On one recent day, troops operating out of a small base surrounded by jagged peaks were conducting "village stability operations," in which Afghans are trained in law enforcement techniques and then asked to visit with local leaders.

The aim is to bridge these remote villages to the U.S.-allied federal Afghan government, whose influence is virtually non-existent. So far, the village stability operations (VSO) in the area have had "mixed" results, says Lt. Col. Bob Wilson, commander of the 3rd Battalion, 3rd Special Forces Group.

"We've done very well in Chamkani proper (the district's largest town), in the village and the bazaar," he says. "But as you move further away, there is a significant increase in Taliban influence from across the border. The people are intimidated by the Taliban's presence and their communities are hesitant to support VSO."

Afghan President Hamid Karzai wants Afghans to handle all security by the end of 2014, when all foreign troops are scheduled to depart Afghanistan. NATO is training hundreds of thousands of Afghans at less-remote bases across the country. However, it is the police officers in smaller villages all over Afghanistan who are expected to be the first line of defense against a Taliban retaking of territory won by coalition forces.

In the past, 1,555 Afghan police officers have been killed according to NATO figures. That's about double the number of Afghan soldiers killed during the same period.

Before he retired this summer, Petraeus stressed that the local defense forces in the thousands of rural villages where most Afghans live is the key to defeating the Taliban. Special Forces commanders here agree, saying the flow of foreign fighters from Pakistan must be stopped by those who live here if peace is to prevail.

There have been several attacks on the Chamkani military base. Since this Green Beret unit's arrival in the spring, the base has been hit with at least 120 rockets and mortars, making it one of the most targeted military outposts in Afghanistan. There were five attacks here in October, Garcia says.

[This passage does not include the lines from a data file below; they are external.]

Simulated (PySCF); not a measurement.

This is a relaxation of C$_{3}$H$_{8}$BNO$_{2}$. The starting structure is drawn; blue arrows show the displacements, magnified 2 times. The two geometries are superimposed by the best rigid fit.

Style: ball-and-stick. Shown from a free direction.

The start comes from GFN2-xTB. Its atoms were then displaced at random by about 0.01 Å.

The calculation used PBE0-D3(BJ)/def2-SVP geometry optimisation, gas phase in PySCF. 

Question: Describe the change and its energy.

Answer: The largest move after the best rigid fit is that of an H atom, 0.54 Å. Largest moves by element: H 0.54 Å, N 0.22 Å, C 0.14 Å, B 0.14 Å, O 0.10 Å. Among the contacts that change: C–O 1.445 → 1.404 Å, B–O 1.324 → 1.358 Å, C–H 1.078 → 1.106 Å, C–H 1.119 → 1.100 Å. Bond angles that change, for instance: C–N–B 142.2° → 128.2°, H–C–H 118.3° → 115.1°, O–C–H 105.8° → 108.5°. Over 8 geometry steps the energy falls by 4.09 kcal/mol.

On the last day of Ramadan in late August, three rockets hit nearby. Two exploded, scorching the outside of a perimeter wall and setting ablaze a nearby hillside.

"It's almost like shooting fish in a fish bowl … and we're the fish," said the Special Forces sergeant.

The Green Berets do get out. Working with Afghan commandos they conduct regular missions throughout the valley here. In one recent battle the Special Forces say they killed 25 insurgents, a toll rarely achieved by conventional forces in one fight.